It’s (Almost) June 9! Are You Ready to Comply with the Final Fiduciary Rule?

At 11:59 p.m. on Friday, June 9, 2017 (the Effective Date), the ERISA definition of a fiduciary will expand to include, for the first time, many financial firms and advisors that provide investment advice to certain employer-sponsored retirement plans and individual retirement accounts (IRAs).  This is because part of the final Department of Labor (DOL) Fiduciary Rule (described in our prior post) takes effect at this time, and will apply to anyone receiving a fee for providing a “recommendation” regarding covered investment transactions. “Recommendation” is broadly defined to include communications that are likely to be considered a suggestion to take, or to refrain from taking, a particular course of action.

After the Effective Date, ERISA fiduciary duties will also extend to the provision of a recommendation regarding whether or not to take a rollover or distribution from an ERISA retirement plan or an IRA, even if the rollover or distribution recommendation is not accompanied by investment advice.
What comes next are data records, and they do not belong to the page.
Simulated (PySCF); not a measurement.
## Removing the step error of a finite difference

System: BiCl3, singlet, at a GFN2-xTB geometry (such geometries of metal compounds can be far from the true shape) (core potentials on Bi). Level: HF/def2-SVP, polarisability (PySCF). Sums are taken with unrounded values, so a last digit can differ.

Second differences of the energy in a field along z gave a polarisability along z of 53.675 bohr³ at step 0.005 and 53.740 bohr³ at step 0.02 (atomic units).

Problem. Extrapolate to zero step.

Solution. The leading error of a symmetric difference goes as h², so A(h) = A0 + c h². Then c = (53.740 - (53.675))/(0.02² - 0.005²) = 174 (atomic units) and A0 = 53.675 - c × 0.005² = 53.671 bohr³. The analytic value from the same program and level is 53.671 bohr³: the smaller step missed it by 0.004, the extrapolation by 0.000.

While the Fiduciary Rule most directly impacts investment advice providers, employer sponsors of ERISA  retirement plans should also be aware of the new rules and of the ways in which plan service provider arrangements and internal human resources practices may be impacted by them.

Key requirements and recommendations for both investment advisors and employer retirement plan sponsors are briefly summarized, below.

Action Items for Advisors

Unless an exception or exemption applies, financial advisors who give investment advice to participants of covered plans and IRAs must now observe impartial conduct standards, and some portions of the DOL Best Interest Contract (BIC) exemption or Principal Transaction exemption (if applicable). This means that advisors must, as of the Effective Date:

  • provide advice in participants’ best interests;
  • receive no more than reasonable compensation; and
  • avoid misleading statements.

By January 1, 2018, the remainder of the BIC and Principal Transaction exemption rules apply and affected advisors must:

  • maintain (and adhere to) written anti-conflict policies and procedures;
  • make required disclosures to advice recipients; and
  • enter into enforceable written contracts relating to the provision of investment advice services relating to covered employer retirement plans and IRAs.

Advisor Transition-Period

Under a temporary non-enforcement policy issued by the DOL on May 22, 2017, neither the DOL nor the IRS will enforce potential violations of the prohibited transaction rules, provided that the advisors are working diligently and in good faith to comply with the new rules.  This temporary non-enforcement policy will end on January 1, 2018, which is also when the remaining parts of the Fiduciary Rule (and exemption) requirements take effect.

Taxes and Penalties for Violation

After January 1, 2018, an advice fiduciary that fails to comply with the new rules, and thereby engages in a prohibited transaction, may be required to refund all fees earned from the transaction and to pay an annual excise tax of 15% on such fees until repayment occurs.  To the extent that such a prohibited transaction relates to an ERISA-subject retirement plan, a violation of the rules could potentially also result in legal claims by retirement plan sponsors or IRA investors, civil penalties, and personal liability for losses or improper profits.

Certain Assets Unaffected

The new rules do not affect any health, disability, term life, or other health-related arrangements or assets that do not contain an investment component.  Personal brokerage accounts (not involving an employer-sponsored retirement plan or any IRA) are also unaffected by the changes.

Action Items for Employer Plan Sponsors

Employer retirement plan sponsors should consider taking the following steps:

  • Review existing educational materials provided to participants to determine whether they remain non-fiduciary “investment education,” or whether they now constitute fiduciary “investment advice.”
  • Review practices relating to rollovers into and out of the plan to determine whether they trigger fiduciary advice-related obligations.
  • Confirm that in-house employees who provide advice to participants (if any) are not being separately compensated for such advice.
  • Review contractual arrangements with advisers to determine which advisers are fiduciaries under the new rules.  For those service provider serving as a fiduciary for the first time under the Fiduciary Rule, expect that agreements will be amended or replaced before January 1, 2018. Any resulting fee changes must be clearly disclosed.
  • Expect to receive additional disclosures beginning in 2018 from investment advice fiduciaries that will rely on the BIC exemption to continue receiving certain types of compensation.  Among other things, these disclosures must describe any of the advice fiduciary’s conflicts of interest, and the types of compensation paid in connection with plan investment recommendations.
  • Carefully review all fee disclosures you receive to ensure that you understand what fees are being charged for plan services. Confirm that the fee structure and amounts of compensation received by advisers are reasonable, in light of the services performed.